Multiple Topological Phases Controlled via Strain in Two-Dimensional Altermagnets

TL;DR

This paper explores how strain can control multiple topological phases in two-dimensional altermagnets, revealing new quantum states and transitions with potential applications in topological spintronics.

Contribution

It introduces a strain-controlled mechanism to switch between topological phases in 2D altermagnets and demonstrates this in monolayer CrO using first-principles calculations.

Findings

Identification of a type-II quantum spin Hall state.

Strain-induced transition to a quantum anomalous Hall state.

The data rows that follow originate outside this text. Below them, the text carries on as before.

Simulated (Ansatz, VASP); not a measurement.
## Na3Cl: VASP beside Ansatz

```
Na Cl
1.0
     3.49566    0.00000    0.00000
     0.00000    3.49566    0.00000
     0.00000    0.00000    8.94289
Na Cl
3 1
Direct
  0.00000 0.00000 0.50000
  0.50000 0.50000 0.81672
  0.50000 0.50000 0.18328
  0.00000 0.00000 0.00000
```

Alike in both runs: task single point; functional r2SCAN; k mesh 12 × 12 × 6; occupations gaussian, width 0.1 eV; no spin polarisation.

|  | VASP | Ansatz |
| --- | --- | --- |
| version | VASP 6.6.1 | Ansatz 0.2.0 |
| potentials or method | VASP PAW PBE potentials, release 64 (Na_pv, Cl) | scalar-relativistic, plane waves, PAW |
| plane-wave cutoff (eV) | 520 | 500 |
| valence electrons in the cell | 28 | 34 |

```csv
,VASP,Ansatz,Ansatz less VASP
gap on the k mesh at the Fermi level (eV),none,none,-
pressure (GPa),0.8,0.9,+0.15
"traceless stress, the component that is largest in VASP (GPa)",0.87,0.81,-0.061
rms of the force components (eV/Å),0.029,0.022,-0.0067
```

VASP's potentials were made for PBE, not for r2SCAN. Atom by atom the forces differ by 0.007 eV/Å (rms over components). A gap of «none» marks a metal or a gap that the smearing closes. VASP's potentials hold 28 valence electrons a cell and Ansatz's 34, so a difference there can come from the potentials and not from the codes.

Demonstration of topological phase control in monolayer CrO.

Abstract

Altermagnets (AMs) are an emergent class of magnetic materials that combine properties of ferromagnets and antiferromagnets, exhibiting spin-polarized Fermi surfaces and zero net magnetic moment due to combined time-reversal and crystal symmetry. Here, we construct a Kondo-lattice model on a two-dimensional square Lieb lattice to investigate the topological properties of AMs. We identify a type-II quantum spin Hall state characterized by spin-polarized counterpropagating edge states. Breaking the $C_{4z}\mathcal{T}$ symmetry, which connects magnetic sublattices, induces a transition to a quantum anomalous Hall state. We further establish a strain-induced mechanism to control these topological phase transitions and present the corresponding phase diagram. Finally, we demonstrate the predicted transitions in monolayer CrO, a realistic altermagnetic candidate, using first-principles calculations. Our findings highlight the potential of 2D AMs as a versatile platform for topological spintronics, enabling strain-tunable helical and chiral edge states within a single system.